I just see it like all applications and libraries that adhere to some standard. Some adhere strictly to the standard whatever that is. Some do that but also add more features to push the industry forward. NVIDIA does that for graphics. Mozilla does that for browsers. Looks like PostgreSQL is starting to take that role with relational databases.
I generally view it as a good thing unless you care about cross-platform. If you do, then don't use the non-standard features.
> Looks like PostgreSQL is starting to take that role with relational databases.
PostgreSQL has been doing this for a long time. It started, actually, as a research project for how to manage very complex forms of data in a relational-like database (many people use it as a purely relational database but that doesn't even begin to scratch the surface of what PostgreSQL can do).
Like the ability to write user defined functions to process data in SQL queries in whatever language you want, for example. Language handlers have long been available not only for SQL, C, and PL/PGSQL (PostgreSQL's variant of Oracle's PL/SQL), but also TCL, Perl, and Python. Third party language handlers are available for Java, PHP, and many more languages. Yes, you can run PHP inside your PostgreSQL database.....
Now new data types are pretty much C-only, but you can also create a lot of the same functionality using composite types and sql. Composite types (and even arrays of composite types) can be tuple elements.
Add to this the object-oriented-inspired features, allowing you to use multiple inheritance to mix in tables and create common interfaces to data (both features older than PostgreSQL's use of SQL).
What this means is you can do some extremely advanced db-stuff with PostgreSQL. This can include:
- I want to create a common interface for notes but avoid a global notes table.
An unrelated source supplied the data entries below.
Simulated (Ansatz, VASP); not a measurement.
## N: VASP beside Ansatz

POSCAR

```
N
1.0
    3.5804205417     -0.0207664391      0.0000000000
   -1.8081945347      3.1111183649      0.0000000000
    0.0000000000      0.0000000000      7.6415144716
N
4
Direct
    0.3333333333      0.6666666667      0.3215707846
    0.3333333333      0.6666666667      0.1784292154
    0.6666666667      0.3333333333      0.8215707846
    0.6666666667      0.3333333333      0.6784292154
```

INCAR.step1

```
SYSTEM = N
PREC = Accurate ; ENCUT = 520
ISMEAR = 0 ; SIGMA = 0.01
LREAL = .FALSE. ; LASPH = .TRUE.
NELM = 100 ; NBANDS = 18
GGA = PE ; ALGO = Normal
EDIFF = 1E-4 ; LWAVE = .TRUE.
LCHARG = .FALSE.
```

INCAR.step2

- I want to scan a series of images stored in the db for those matching an algorithm in a Java library showing which are likely images of sunsets.
- I want to add support for a third party Java full text search engine into the back-end so I can call its functions from inside SQL queries.
> But how is that different from the old MS battle-cry "embrace, extend, extinguish"?
It's OSS. That alone makes it different. Anybody can continue work on it or even fork it.
Postgres is an awesome database and an awesome project. I think the core developers have a good blend of being committed to supporting the SQL standard and adding new non-standard features. If you read through the docs they usually specify if a given feature is standard SQL or a Postgres extenstion. If you want to use something new that isn't standardized yet you have that option. If you don't, you have the info that it's not. The choice is yours.
> It's the "extinguish" part I'm concerned about.
I'm not sure I understand this. Are you worried about Postgres extinguishing its competitor databases (MySQL, Oracle, SQL Server, ... etc)? I'll be honest that I do see that happening but it's not malicious. It's just a better product. For transactional/persistent storage of data I don't see myself recommending anything else.
There is no single point of ownership behind the Postgres project, no profit margins or sales goals. Thus there is no need to eliminate other platforms, but simply to be the best project the contributors can create.
I generally view it as a good thing unless you care about cross-platform. If you do, then don't use the non-standard features.